While facilitating the easy transmission and storage of information, electronic communications also raise significant challenges in a litigation context, specifically for the discovery of electronic documents.

Among those challenges is the sheer mass of materials that these communications potentially represent. When electronic documents, most notably e-mails, become the subject of discovery, litigants and their counsel may be faced with a morass of data and materials to be sorted for relevance and privilege.

The recent Ontario Superior Court decision in Air Canada v. Westjet Airlines Ltd. illustrates the scope of this challenge. In that case, Air Canada sought an order confirming that, by disclosing 75,000 electronic documents to Westjet, it did not waive privilege over any confidential materials inadvertently included in the disclosure, arguing that a complete review would be laborious, time-consuming and expensive.

The judge denied the order sought by Air Canada and observed that the Guidelines for the Discovery of Electronic Documents in Ontario (Ontario Guidelines) expressly contemplate a detailed review for relevance and privilege after completion of the electronic search and before disclosure to the opposing party.

The fact that such a review might be “costly and laborious,” as alleged by Air Canada, did not justify either dispensing with its necessity or shifting the onus of review away from the disclosing party.

Recent case law in the United States has shown that the methods of electronic searching and review may themselves be subject to disclosure, to enable opposing counsel or a court to verify the adequacy of the review.

In the U.S. decision of Peskoff v. Faber, the plaintiff sought further disclosure of e-mails not contained on the disks after disclosure by the defendant of certain electronic documents via computer disks. The defendant maintained that it had completed thorough electronic searches for relevant documents and made complete disclosure. The court ordered the defendant to provide a detailed affidavit accounting for its electronic search process.

The court order is consistent with an emerging practice in the United States requiring litigants to disclose keywords and other details of their electronic search-and-review methods during the discovery process.

McCarthy Tétrault Notes:

Planning data management and review methods carefully, and ensuring that specific searches are thoroughly documented when they are carried out, should now form part of every company’s best practices when dealing with electronic materials relevant to litigation.
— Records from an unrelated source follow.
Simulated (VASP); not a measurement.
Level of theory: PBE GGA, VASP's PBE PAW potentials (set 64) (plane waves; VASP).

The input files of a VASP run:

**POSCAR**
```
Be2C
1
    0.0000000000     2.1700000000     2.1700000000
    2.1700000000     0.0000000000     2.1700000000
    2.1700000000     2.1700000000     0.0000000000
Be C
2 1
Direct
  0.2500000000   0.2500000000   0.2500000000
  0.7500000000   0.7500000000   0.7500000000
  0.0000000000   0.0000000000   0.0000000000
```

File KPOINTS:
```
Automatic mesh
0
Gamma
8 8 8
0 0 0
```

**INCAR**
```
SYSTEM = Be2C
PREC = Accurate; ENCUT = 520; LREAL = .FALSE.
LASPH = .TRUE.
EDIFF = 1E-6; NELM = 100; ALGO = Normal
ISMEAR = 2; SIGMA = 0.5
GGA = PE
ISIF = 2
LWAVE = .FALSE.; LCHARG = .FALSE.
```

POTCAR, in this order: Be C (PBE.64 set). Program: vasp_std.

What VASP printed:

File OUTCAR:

You should also be aware that the metadata underlying electronic documents, and not just the content of documents themselves, may be the subject of disclosure. For example, under the Ontario Guidelines, it is no longer acceptable for a company to simply burn relevant e-mails onto a CD or print hard copies to deliver to counsel to review.

Rather, “As soon as litigation is contemplated or threatened, parties should immediately take reasonable and good faith steps to preserve electronic documents.” Your lawyer may be required to “create litigation copies of potentially relevant active data sources, for example by means of electronic back-up or forensic copying of the documents, so as to preserve potentially relevant metadata.” Indeed, clients may be at risk of court sanctions, including spoliation findings, for failing to adhere to the Ontario Guidelines.

Comparable guidelines and practice directions have either been introduced or are being designed for all Canadian jurisdictions.

Whenever a company needs to search and retrieve electronic documents (because of actual or impending litigation), it is important to ensure that it has the expertise and research tools, or access to service providers with the expertise, tools and knowledge of the company’s data storage practice to appropriately preserve and identify the relevant documents and metadata.